Years later these applications (breathing imitations of frankensteins monster) rise up again to cause yet another “engaging” experience. This is typically the point where everyone has adapted to everything, the run departement knows that the world is not perfect but has accepted the situation.
But now that application is so slow in production, that people call for help and solutions. Unfortunately this is often again a squeeze situation (if it would’nt be considered urgent by management it would not have been brought up), so the drama developes again. Experts are invited to fix it in “as fast as you can” and new hardware is beeing ordered (despite nobody even previously analyzing that application in depth). But now things are different, actually worse. Because you do not have any low hanging fruits, those were collected by the initial go live fire departement. So we have an application with almost exclusively design driven performance problems which require an in depth analysis, without the time to do so. In addition you do not have a fresh application anymore – years in production have added a ton of changes, workarounds and features. Sumed up: Peace of cake!
Change your perception of performance
This does not have to be the way things develop, really! I know my view on performance tuning differs from that of my colleagues, but what I also try to communicate is that performance is a currency. A currency you can stack up when it is cheap to do so.

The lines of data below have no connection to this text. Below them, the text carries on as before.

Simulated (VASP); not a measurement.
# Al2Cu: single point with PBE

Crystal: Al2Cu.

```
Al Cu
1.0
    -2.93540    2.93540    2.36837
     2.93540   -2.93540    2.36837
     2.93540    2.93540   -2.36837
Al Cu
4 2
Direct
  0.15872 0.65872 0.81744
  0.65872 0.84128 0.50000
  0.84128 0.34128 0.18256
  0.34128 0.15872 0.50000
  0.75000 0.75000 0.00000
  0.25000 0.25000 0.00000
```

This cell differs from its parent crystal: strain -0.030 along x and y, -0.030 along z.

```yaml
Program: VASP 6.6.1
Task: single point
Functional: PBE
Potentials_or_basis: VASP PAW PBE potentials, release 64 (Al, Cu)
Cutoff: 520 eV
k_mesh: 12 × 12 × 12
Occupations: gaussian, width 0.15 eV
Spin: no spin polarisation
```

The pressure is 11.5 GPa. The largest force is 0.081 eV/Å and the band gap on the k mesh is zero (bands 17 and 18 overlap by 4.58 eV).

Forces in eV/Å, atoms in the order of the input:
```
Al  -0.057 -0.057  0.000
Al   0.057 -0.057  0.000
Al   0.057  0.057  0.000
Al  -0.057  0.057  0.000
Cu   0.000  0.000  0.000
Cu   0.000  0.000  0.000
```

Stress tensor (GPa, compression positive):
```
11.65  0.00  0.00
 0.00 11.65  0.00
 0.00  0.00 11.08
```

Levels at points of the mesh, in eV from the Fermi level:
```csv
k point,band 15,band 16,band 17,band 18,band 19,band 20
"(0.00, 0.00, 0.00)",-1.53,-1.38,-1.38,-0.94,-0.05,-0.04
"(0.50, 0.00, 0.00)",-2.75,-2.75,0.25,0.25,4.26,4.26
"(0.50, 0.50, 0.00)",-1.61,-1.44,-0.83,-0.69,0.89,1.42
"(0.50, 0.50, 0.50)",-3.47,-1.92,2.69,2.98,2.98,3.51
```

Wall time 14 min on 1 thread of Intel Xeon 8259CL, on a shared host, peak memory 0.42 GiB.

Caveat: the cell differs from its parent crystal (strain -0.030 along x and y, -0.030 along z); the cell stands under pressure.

You can save up for unbenefitial changes in hardware prices ( Anyone checked RAM prices recently?), for new features you would like to design and implement, or simply to have a buffer you can use on the operational level to give your organisation the ability to recover from unexpected errors without appearing in the news. After all people do not often complain about HP reserves in their car, even if they do not use them every day.
Now really good performance tuning results do require effort and the right people to do so, but since you will probably have to do it at some point in time – do it before you actually get into a squeeze situation. Quality work takes time, you do not have that luxury in a squeeze.